Tuesday Thoughts – Life & Crimes of Doris Payne

Life and crimes of Doris Payne

The required US legal disclaimer: All images are the property of their owners I reproduce them here under the Fair Use Doctrine of the copyright law for commentary and critique

I’ve admitted it here before I’m a crime documentary junkie. I also adore Hollywood heist movies. When I found this documentary on Netflix little did I know I found something that mixed the best of both.

Doris’s story is one from rags to riches to well being on trial when in her 80s for doing what she’d done all her life.  The stories are thrilling and yes in some you can’t help but root for Doris.  Sure steal that watch from the bigoted jeweler who dumped you for the white customer.  Yes get the best of the snooty Parisians, and so on.  Just like in a heist movie the thieves are beautiful, smart, and charming – like Brad Pitt, George Clooney – what’s not to like?  Her tales of escaping Monte Carlo jail and others are thrilling and glamorously simple.    This is the stuff of Hollywood.

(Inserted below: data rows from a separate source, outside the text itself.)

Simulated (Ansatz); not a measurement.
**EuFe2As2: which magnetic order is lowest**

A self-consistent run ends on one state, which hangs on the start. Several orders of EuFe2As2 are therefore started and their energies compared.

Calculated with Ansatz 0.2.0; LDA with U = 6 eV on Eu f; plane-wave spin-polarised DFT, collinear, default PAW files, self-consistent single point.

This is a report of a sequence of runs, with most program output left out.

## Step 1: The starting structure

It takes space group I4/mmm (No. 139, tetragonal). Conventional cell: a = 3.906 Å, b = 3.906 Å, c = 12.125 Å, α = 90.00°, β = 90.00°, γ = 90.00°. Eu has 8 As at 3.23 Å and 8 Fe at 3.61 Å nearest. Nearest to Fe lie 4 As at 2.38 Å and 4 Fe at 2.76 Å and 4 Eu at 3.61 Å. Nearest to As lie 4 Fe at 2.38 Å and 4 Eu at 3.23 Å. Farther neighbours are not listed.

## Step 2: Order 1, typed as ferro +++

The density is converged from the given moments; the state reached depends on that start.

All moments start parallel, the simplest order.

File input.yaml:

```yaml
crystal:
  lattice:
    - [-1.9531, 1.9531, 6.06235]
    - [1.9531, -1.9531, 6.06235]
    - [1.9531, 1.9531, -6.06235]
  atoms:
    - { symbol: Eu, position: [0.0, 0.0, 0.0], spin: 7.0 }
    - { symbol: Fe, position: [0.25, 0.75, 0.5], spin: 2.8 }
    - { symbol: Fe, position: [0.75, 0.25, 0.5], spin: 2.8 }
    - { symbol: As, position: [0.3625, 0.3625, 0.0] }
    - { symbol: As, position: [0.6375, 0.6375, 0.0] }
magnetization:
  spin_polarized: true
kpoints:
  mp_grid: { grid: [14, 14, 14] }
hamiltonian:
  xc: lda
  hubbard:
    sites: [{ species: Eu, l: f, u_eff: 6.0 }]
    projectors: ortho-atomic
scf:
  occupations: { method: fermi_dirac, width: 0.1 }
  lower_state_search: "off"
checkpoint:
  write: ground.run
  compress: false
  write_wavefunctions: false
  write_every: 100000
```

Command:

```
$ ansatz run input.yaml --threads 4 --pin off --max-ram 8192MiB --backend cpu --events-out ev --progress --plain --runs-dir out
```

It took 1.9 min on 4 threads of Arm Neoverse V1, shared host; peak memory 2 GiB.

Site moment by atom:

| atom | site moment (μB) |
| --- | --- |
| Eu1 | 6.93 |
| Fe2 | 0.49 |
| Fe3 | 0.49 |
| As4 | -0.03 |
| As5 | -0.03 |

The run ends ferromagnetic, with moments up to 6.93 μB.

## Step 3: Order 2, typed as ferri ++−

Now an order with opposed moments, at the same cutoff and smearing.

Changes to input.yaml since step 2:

Then the real details.  No she didn’t retire happy and rich.  The money’s gone. All of it.  Gone.  She’s living in a shelter, but manages to have Chanel cosmetics.  As we follow her through one of her recent tribulations with the now all present surveillance cameras.  As charming as she is, we see that she lies directly to us, her friend, her lawyer, and her children.  Makes me wonder just what was left out of the thrilling heist and escape tales she told.

In the end, Doris has to pay for her crimes.  Yes even at her age.  As entertaining as it is in fiction, it isn’t so in real life.  It’s not like she built a great life for herself of her children with it.  She didn’t rob the rich and make something of it.  No, it’s all gone.  Now she’s left selling her past to the movies and facing the rest of her life in jail.

I like how the documentary let us live the story.  Let us hear it out live the glamour of it.  Then centered on the real world problems of Doris today.  It did well in drawing the line between the dream glamour of it and the harsh reality.

It’s certainly a tale worth watching but in the end I don’t think it’s worth living.  Some things are just better as fiction.